I can think of three ways of testing for equality between strings with case sensitivity. They are using the String.Compare function, an encoding such as EncodeHex, or a hashing such as SHA256. (This is because a Xojo string remembers case but doesn’t operate on them with case sensitivity.) The EncodeHex method seems best, with the following results:
6.372 seconds for 100,000 String.Compare
0.0220001 seconds for 100,000 HexEncoding comparisons
1.605 seconds for 100,000 Hashing comparisons
0.01 seconds for 100,000 case-insensitive string comparisons
These results were obtained after running the following code:
dim strTest1 as string = "Test"
dim strTest2 as string = "Test"
dim intRounds as integer
dim strMessage as string
dim dblSeconds as double =xojo.core.date.Now.SecondsFrom1970
do until intRounds = 10000
intRounds = intRounds + 1
if strTest1.Compare(strTest2, ComparisonOptions.CaseSensitive) <> 0 then
break
end if
loop
strMessage = str(xojo.core.date.Now.SecondsFrom1970 - dblSeconds) + " seconds for 100,000 String.Compare"

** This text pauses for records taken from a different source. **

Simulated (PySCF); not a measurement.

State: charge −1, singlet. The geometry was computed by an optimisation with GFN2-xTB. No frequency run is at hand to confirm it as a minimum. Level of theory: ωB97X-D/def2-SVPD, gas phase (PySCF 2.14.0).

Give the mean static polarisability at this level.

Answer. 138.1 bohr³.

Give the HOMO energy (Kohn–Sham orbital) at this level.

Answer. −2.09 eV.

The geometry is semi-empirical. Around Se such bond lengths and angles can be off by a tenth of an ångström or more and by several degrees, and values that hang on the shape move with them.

dblSeconds =xojo.core.date.Now.SecondsFrom1970
intRounds = 0
do until intRounds = 10000
intRounds = intRounds + 1
If EncodeHex(strTest1) <> EncodeHex(strTest2) then
break
end if
loop
strMessage = strMessage + chr(13) + str(xojo.core.date.Now.SecondsFrom1970 - dblSeconds) + " seconds for 100,000 HexEncoding comparisons"
dblSeconds =xojo.core.date.Now.SecondsFrom1970
intRounds = 0
do until intRounds = 10000
intRounds = intRounds + 1
If crypto.SHA512(strTest1) <> crypto.SHA512(strTest2) then
break
end if
loop
strMessage = strMessage + chr(13) + str(xojo.core.date.Now.SecondsFrom1970 - dblSeconds) + " seconds for 100,000 Hashing comparisons"
dblSeconds =xojo.core.date.Now.SecondsFrom1970
intRounds = 0
do until intRounds = 10000
intRounds = intRounds + 1
If strTest1 <> strTest2 then
break
end if
loop
strMessage = strMessage + chr(13) + str(xojo.core.date.Now.SecondsFrom1970 - dblSeconds) + " seconds for 100,000 case-insensitive string comparisons"
TextArea1.Text = strMessage
EncodeHex ignores string encoding and operates directly on the bytes of the string. String.Compare has to evaluate the bytes in light of the encoding, so it will take longer. I’m a little surprised by your results of a straight string comparison. Seems like it shouldn’t be the fastest.
Using EncodeHex with Extends also allows you to add the encoding to a string more easily to produce more readable code in the usual manner like this which cannot be done with String.Compare:
If strTest1.EncodeAsHex = strTest2.EncodeAsHex then
The Module’s method extends strings like this:
Function EncodeAsHex(Extends str As String) As string
return EncodeHex(str)
End Function
(Although for some reason, in our copy of 2020r3.2 I had to toggle the Private and Public Scopes in the Method’s menu before it was recognised in other parts of the project.)
I didn’t even think to check StrComp as I thought it would be about the same as Compare. This could use an explanation from the engineers as it what it’s doing differently.
Checking it in Instruments (which is a fantastic tool, by the way) it looks like most of the time is being wasted doing a Runtime Stack Check inside the TextEncoding.OperatorCompare function:
Edit to add: Correction, about 60% of the time is wasted in the stack check, but even with that removed, RuntimeCompareTextWithOptions still looks rather slow…
That’s a pretty interesting topic. Within my App I have a routine which checks the letters of every single String for Upper-/Lowercase to prepare them for another process. I have the following function:
Private Function IsLowercase(value As String) As Boolean
Var iResult As Integer = value.Compare(value.Lowercase, ComparisonOptions.CaseSensitive)
Return iResult = 0
End Function
Yeah, this function will use some time for large String to proceed each single character within a loop. Since it looks like String.Compare is not well optimized in this topic, do you have another suggestion to speed it up by not using String.Compare?